BLOOMINGTON, Ind. – Hydropower carries the potential to play a major role in a future low-carbon energy transition, but dealing with some of the challenges presented by the expansion of hydropower will require innovative thinking.
The need for such innovation was the driving force behind the “Rethinking hydropower to satisfy energy, climate, and biodiversity goals” workgroup recently hosted by researchers from the Paul H. O’Neill School of Public and Environmental Affairs. Assistant Professor Rafael M. Almeida, Executive Associate Dean Todd Royer, and Assistant Professor Zhiying Li welcomed colleagues from more than 10 other universities, national labs, non-governmental organizations, and industry to discuss strategies to expand hydropower.

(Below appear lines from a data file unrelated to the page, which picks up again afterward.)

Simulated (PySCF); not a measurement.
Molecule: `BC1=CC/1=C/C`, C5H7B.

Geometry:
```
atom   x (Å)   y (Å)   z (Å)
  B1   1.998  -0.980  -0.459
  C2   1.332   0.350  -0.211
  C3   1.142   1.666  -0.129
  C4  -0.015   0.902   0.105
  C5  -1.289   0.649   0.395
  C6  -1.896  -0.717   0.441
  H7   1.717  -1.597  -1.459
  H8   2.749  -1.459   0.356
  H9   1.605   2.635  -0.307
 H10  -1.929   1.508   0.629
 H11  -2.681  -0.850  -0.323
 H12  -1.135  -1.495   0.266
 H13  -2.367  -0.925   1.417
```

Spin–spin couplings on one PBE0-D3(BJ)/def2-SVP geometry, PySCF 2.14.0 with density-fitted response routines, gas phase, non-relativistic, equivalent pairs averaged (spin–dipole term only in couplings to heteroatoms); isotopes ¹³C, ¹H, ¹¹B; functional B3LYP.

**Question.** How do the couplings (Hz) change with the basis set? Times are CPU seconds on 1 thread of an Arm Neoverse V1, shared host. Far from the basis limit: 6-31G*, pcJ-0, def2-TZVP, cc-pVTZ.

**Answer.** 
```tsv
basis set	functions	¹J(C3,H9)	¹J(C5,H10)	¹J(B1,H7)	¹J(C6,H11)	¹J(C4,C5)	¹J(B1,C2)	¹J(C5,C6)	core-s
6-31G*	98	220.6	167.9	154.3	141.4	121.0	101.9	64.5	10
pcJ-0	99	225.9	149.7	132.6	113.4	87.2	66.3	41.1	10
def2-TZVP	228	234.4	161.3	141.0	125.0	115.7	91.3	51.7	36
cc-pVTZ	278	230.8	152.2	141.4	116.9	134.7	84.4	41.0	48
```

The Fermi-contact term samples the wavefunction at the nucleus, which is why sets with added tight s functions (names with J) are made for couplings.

The discussions led to a set of policy-relevant insights on how the use of emerging technologies could help nations expand hydropower generation to support low-carbon electricity grids while minimizing the substantial ecological and social disruptions that hydropower has historically caused to rivers, floodplains, deltas, and the communities that rely on them.
“I am part of a large interdisciplinary working group that brings together academics from universities in the U.S. and abroad focusing on evaluating solutions to minimize the environmental and social impacts of hydropower as nations worldwide work to decarbonize their economies,” Almeida said. “We recognized the importance of convening the whole group to explore innovative approaches for rethinking hydropower development to balance energy, climate, and biodiversity goals.”
Hydropower is the world’s dominant renewable energy source, and additional hydropower facilities are expected to be built globally to support grid stability as variable renewable energy sources like wind and solar continue to grow. Although hydropower may be critical in ensuring a reliable energy supply in certain regions, avoiding the exacerbation of its social and environmental footprint will be key as new projects move forward.
“Much of the future hydropower development is likely to take place in ecologically sensitive river basins in the Global South, where both untapped hydropower potential and biodiversity are high,” Almeida said. “In our working group, we discussed whether scalable and feasible alternatives exist to expand energy generation from hydropower and other water-based technologies without building new dams that could further disrupt global river systems.”
Among the emerging technologies discussed by the group were modernization of aging turbines at existing facilities, adding turbines to non-power dams, deploying floating solar on hydropower reservoirs, building off-channel pumped-storage systems to avoid river impacts, and using AI to optimize operations and integration with other renewables.
The group chose to host its first meeting at the O’Neill School due to its long-standing reputation for producing policy-relevant insights that support sustainability.
“The insights gained from our three-day workshop underscored the significant global potential of these emerging technologies to help countries meet their renewable energy targets while avoiding many of the characteristic environmental and social impacts associated with conventional hydropower dams,” Almeida said. “Our discussions culminated in the development of a draft for a policy-focused essay, which we are now refining and plan to submit to a scientific journal in the near future.”
The initiative is supported by seed funding from Cornell University’s Atkinson Center for Sustainability, supplemented by Cornell’s AI for Science Institute.